S&P also said it is downgrading to ‘BBB-’ the $240 million senior debt issued by Hartford Life Inc.
It affirmed its ratings on the holding company, the holding company debt, and the property/casualty subsidiaries represented by the Hartford Fire group.
In its response, Moody’s Investors Service affirmed the credit ratings of The Hartford Financial Services Group Inc. and its key operating subsidiaries.
Moody’s changed the outlook on Hartford Life & Annuity Insurance Co. (insurance financial strength (IFS) at A3), which contains the majority of the group’s individual annuity business, to negative from stable. The outlook on The Hartford’s other life subsidiaries, P/C subsidiaries and holding company remains stable, according to Moody’s.

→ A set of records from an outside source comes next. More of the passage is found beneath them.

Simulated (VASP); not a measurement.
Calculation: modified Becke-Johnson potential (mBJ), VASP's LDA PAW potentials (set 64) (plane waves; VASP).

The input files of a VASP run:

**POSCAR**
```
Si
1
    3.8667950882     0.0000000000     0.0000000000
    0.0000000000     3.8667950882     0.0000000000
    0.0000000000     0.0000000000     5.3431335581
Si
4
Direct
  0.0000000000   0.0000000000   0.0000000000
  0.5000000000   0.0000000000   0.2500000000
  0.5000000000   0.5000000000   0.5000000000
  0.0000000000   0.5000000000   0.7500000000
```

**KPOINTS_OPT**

S&P lowered its counterparty credit and insurer financial strength ratings on most of the subsidiaries of Hartford Financial Services Group Inc. previously considered aggregated under Hartford Life: Hartford Life and Accident Insurance Co. (HLA), Hartford Life Insurance Co. (HLIC), Hartford Life and Annuity Insurance Co. (HLAI), Hartford International Life Reassurance Corp. (HILRE).
At the same time, S&P affirmed its ‘BBB/A-2′ ratings on HIG itself and those on its holding company debt, and its P/C insurance operating subsidiaries.
The ‘A-’ rating on American Maturity Life Insurance Co. (AML) was affirmed by SP. The outlook on HLAI is negative, and the outlook on all other Hartford entities is stable.
S&P said its rating actions reflect a change in its view of Hartford Life’s group status, given that its ultimate parent, HIG, intends to withdraw sales of individual annuities while seeking to sell its individual life and retirement plan businesses. The revised ratings are based on each subsidiaries’ stand-alone credit characteristics and the reduced implied support from the parent, S&P said.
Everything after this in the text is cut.